Take care of garden chores early in the morning, concentrating on watering. We’re still in survival mode until this heat wave breaks.

* Keep your vegetable garden watered, mulched and weeded. Water before 8 a.m. to conserve moisture.

* Prevent sunburn; provide temporary shade for tomatoes, peppers, eggplant, melons, squash and other crops with “sensitive” skin.

* Hold off on feeding plants until temperatures cool back down to “normal” range. That means daytime highs in the low to mid 90s.

* Don’t let tomatoes wilt or dry out completely. Give tomatoes a deep watering two to three times a week. Harvest vegetables promptly to encourage plants to produce more.

* Squash especially tends to grow rapidly in hot weather. Keep an eye on zucchini.

* Some weeds thrive in hot weather. Whack them before they go to seed.

* Pinch back chrysanthemums for bushy plants and more flowers in September.

* Harvest tomatoes, squash, peppers and eggplant. Prompt picking will help keep plants producing.

* Remove spent flowers from roses, daylilies and other bloomers as they finish flowering.

* Pinch off blooms from basil so the plant will grow more leaves.

* Cut back lavender after flowering to promote a second bloom.

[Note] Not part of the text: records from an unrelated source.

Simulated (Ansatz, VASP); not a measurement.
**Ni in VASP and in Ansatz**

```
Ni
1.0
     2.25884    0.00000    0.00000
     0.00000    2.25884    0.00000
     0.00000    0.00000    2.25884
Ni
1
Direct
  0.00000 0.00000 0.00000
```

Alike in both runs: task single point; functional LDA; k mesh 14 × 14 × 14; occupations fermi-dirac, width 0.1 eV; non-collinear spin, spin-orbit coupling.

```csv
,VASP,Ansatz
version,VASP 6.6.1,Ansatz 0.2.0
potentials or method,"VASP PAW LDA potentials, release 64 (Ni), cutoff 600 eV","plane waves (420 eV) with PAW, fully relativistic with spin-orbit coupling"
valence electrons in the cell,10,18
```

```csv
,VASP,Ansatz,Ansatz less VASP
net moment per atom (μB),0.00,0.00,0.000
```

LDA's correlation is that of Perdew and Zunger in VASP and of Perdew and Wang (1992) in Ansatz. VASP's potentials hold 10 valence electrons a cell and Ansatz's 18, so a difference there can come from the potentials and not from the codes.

* One good thing about hot days: Most lawns stop growing when temperatures top 95 degrees. Keep mower blades set on high.

* Once the weather cools down a little, it’s not too late to add a splash of color. Plant petunias, snapdragons, zinnias and marigolds.

* After the heat wave, plant corn, pumpkins, radishes, winter squash and sunflowers. Make sure the seeds stay hydrated.